Scotland-based social enterprise and Big Issue Invest investee Viarama is piecing itself back together after heartless thieves ransacked its East Linton centre.
In the early hours of Saturday morning, those responsible took nearly all of the tech the world’s first virtual reality social enterprise needs to keep enabling elderly people and children to have enriching experiences.
“All of our VR kit was taken,” chief executive Billy Agnew said. “That includes the kit we use to visit schools, nursing homes, hospices, respite centres, and libraries across Scotland. The hardest part to take was that they even stole the wee bit of money we’ve collected for Leuchie House, a respite centre we work with every week.”
The Viarama team was scheduled to visit a local primary school and a hospice this week but Agnew was forced to cancel after robbers smashed their way into the premises through a side window.
Staff discovered the scene of devastation when they arrived for work on Saturday morning.
A lack of CCTV in the centre – due to little funding for the social enterprise, Agnew said – means police do not have a description of the suspect(s).
“At the moment we’re dealing with the insurance company but we’ll also need to fully secure our offices, as I don’t think I could take this happening again,” the chief executive added. “We’ll now need need an alarm system, CCTV, and all of that costs money we don’t have.”
Agnew added that he had to send staff home with no future work in sight, which has been upsetting for both him and staff. The social enterprise is completely without income at present.
But Agnew is optimistic about the social enterprise’s ability to bounce back. “We’re down but not out,” he said. “We’ll find a way to return stronger than before to deliver VR to those who will benefit most from it.”

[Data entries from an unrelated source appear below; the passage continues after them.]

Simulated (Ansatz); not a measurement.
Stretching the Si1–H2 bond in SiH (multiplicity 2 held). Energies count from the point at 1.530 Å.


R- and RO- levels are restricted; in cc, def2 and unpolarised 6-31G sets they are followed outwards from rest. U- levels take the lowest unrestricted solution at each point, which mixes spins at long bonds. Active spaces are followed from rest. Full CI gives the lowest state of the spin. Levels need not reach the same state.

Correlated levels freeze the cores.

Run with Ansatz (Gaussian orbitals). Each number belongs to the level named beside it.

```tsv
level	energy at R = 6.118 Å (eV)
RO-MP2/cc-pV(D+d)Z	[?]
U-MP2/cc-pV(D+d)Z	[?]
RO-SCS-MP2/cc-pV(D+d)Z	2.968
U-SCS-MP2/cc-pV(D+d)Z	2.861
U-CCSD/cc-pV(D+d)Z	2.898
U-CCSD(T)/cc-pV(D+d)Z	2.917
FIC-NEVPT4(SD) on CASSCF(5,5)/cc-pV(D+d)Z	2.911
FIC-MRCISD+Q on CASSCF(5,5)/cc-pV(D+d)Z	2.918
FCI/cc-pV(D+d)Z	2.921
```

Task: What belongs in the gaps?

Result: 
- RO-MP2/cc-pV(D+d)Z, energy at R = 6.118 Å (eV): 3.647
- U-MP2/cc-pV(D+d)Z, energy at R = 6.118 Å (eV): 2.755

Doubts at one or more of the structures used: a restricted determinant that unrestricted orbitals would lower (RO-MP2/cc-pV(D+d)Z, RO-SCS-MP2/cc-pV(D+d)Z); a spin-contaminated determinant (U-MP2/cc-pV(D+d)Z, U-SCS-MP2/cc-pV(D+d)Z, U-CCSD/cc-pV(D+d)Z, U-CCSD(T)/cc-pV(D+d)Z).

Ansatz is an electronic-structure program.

The community around Viarama has come together in the aftermath of the break-in, with hundreds of people from around the world sending messages of support. Friends of the social enterprise have set up a crowdfunding page so that it can try to recuperate some of the costs of equipment lost in the incident.
“It’s been truly heartwarming,” Agnew said. “Our work has touched many people and it restores our faith in human nature to see so many people willing us to return. It’s really moving.”